People are thinking about technology, but in 1923 people were very familiar with breathtaking technological change. The complete reversal of some social norms, on the other hand, would be almost existentially disturbing to these dudes who believe in the great benevolent Christian empires, and in some cases thought ending slavery was a mistake.
I have to wonder what the residents of the 1920’s third world would think. I’m sure there would be many interesting perspectives.
Those type of headlines upset way too many people today. It’s the point of the make America great again slogan.
I don’t think you realize how far tech has advanced in 100 years. Commercial flights didn’t really exist in their current form of scheduled flights between airports. Computers didn’t exist beyond mechanical ones that aren’t really comparable. Electricity was only in half of households in 1925. Telephone lines were only local and required manual switching by operators.
Breathtaking technology in the 1920s has nothing on what we can do today.
I mean yeah but the point is that technological advancement was still a common occurance. Like, yeah a sensationalized article about self driving cars would blow some minds but to most i think it wouldn’t really make any bigger waves then basic cars already were at the time. How can they be blown away by the concept of self driving when the vehicle itself is so new and interesting you know? AI is so abstract that even today most people don’t understand it, 100 years ago it’d just be “another new thing” just like it is today… We are actually less accustomed to ground shaking new inventions so I’d argue that 100 years ago a lot of our modern tech would be less exciting given the regularity in which things were changing then.
Social upheaval however is ALWAYS a huge deal, especially for the time. Bear in mind that Progressivism is a fairly new ideology in the States. For literally hundreds of years social change came at a snails pace and took serious, concerted effort. Nowadays we are on average much more open to change and accepting of diversity in all it’s forms, but there’s a reason everyone remembers the name Martin Luther King Jr., versus… Ruth Bader Ginsburg I guess?

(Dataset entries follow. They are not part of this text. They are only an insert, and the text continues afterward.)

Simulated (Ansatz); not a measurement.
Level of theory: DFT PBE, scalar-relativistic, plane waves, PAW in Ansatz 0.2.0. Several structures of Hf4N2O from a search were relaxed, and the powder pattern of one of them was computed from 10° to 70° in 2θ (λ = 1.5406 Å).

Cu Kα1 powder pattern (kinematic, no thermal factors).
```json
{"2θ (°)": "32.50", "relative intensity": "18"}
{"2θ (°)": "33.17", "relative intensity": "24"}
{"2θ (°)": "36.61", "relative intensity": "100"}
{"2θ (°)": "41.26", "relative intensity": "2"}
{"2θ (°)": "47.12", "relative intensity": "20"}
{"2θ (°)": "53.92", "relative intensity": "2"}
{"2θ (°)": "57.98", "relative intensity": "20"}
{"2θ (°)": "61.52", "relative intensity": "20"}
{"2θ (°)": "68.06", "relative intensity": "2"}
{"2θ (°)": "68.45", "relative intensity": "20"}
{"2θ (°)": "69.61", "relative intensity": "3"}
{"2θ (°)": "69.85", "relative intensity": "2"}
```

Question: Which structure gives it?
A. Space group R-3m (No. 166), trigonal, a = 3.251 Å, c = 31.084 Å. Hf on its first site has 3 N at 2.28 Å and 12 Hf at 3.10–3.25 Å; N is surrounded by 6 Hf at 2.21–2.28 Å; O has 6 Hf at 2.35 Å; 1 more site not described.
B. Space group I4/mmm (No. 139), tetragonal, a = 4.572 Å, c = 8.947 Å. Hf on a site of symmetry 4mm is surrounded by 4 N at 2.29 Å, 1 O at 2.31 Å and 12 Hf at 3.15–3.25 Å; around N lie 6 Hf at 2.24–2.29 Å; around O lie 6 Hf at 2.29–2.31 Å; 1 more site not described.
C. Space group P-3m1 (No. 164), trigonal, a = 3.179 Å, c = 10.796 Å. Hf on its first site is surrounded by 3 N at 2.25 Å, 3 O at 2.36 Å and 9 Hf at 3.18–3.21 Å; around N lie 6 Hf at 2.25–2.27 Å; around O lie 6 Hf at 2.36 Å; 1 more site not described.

“XXI-century people carry in their pockets a machine that lets then see what’s happenning on the other side of the planet as it happens, check the biggest encyclopedia there is without having the go to a library, talk live to people anywhere in the World and which can calculate the most complex mathematical problems in a fraction of a second”.
It’s not technological change that would be unimaginable but rather what ended up being done with it as, at least judging by SciFi films over the years, people tend to look at what they have and more or less lineraly project forward.
I mean, look what what Metropolis expected the future would be or even the 1970s film and TV-series idea of the kind of materials, design and human machine interfaces the future would have (it’s kinda funny to look at the CRT-display-based “future” tech of 70s TV series).
Mind you, socially mankind doesn’t seem to have evolved much in these 100 years, but in terms of Tech and the possibilities openned by it, it has.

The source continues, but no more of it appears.